Abstraction leads to profits
Posted by David Chandler on October 1, 2005
I found an interesting quote in an interview with Microsoft great (and very rich man) Charles Simonyi. Speaking of his early days at Microsoft writing their first spreadsheet program, Multiplan, (which was subsequently wiped out by Lotus 1-2-3), he says:
We were competing very effectively against Visicalc using a strategy that is very much like Java today; it was a platform independent, interpretive, bytecoded system, that enabled us at one point to run on 100 different platforms, so we could fund the international organization and get acquainted with localization problems, and all those things.
Abstraction and the reusability it enables is a powerful support of profitability. Object-oriented programming was a step up in abstraction, followed by patterns, and in a related vein, components. What’s next?
According to Simonyi, Intentional Programming, which is yet another step up in abstraction that lets you specify the INTENT of algorithms and relationships in a language-independent, platform-independent way. It will be very, very interesting to see what happens next.

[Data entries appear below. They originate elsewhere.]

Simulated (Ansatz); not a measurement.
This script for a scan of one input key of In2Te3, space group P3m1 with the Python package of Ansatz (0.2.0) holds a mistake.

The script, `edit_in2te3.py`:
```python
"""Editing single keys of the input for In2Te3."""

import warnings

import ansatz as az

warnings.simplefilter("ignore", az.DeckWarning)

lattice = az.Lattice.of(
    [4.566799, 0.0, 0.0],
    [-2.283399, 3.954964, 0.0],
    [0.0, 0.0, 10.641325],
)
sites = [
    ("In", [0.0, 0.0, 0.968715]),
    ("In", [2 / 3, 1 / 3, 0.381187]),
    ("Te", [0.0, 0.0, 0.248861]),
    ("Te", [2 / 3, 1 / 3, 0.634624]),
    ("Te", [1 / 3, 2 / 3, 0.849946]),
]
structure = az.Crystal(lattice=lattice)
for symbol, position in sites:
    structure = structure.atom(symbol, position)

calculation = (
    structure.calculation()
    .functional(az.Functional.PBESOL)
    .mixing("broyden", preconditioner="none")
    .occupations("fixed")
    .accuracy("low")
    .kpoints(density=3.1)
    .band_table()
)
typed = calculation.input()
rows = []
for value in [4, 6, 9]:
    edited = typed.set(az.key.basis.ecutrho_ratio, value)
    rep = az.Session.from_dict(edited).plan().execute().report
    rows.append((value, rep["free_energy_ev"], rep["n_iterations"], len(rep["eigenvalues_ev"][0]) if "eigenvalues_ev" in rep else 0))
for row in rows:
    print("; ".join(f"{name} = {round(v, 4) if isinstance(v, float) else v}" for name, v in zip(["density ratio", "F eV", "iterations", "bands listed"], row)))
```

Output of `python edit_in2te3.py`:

However, the failure of Multiplan may also provide a warning to purveyors of Intentional Programming. Simonyi continues:
Actually, Multiplan, our spreadsheet, remained very popular in Europe, for much longer than in the States. What happened in the States was that Lotus 1-2-3, wiped us out. So that was kind of difficult, but it was our fault. We were betting on the wrong horse — the mixed market with a variety of systems, instead of the right horse, which happened to be also ourselves, namely MS-DOS.
Microsoft, having learned its lesson early, seems to have never repeated the “mistake” of pursuing a multi-platform strategy. Perhaps the apparent conflict of interest between Intentional Programming and the Microsoft cash cow is why we haven’t see it yet. Can Sun beat Microsoft to the punch on this one?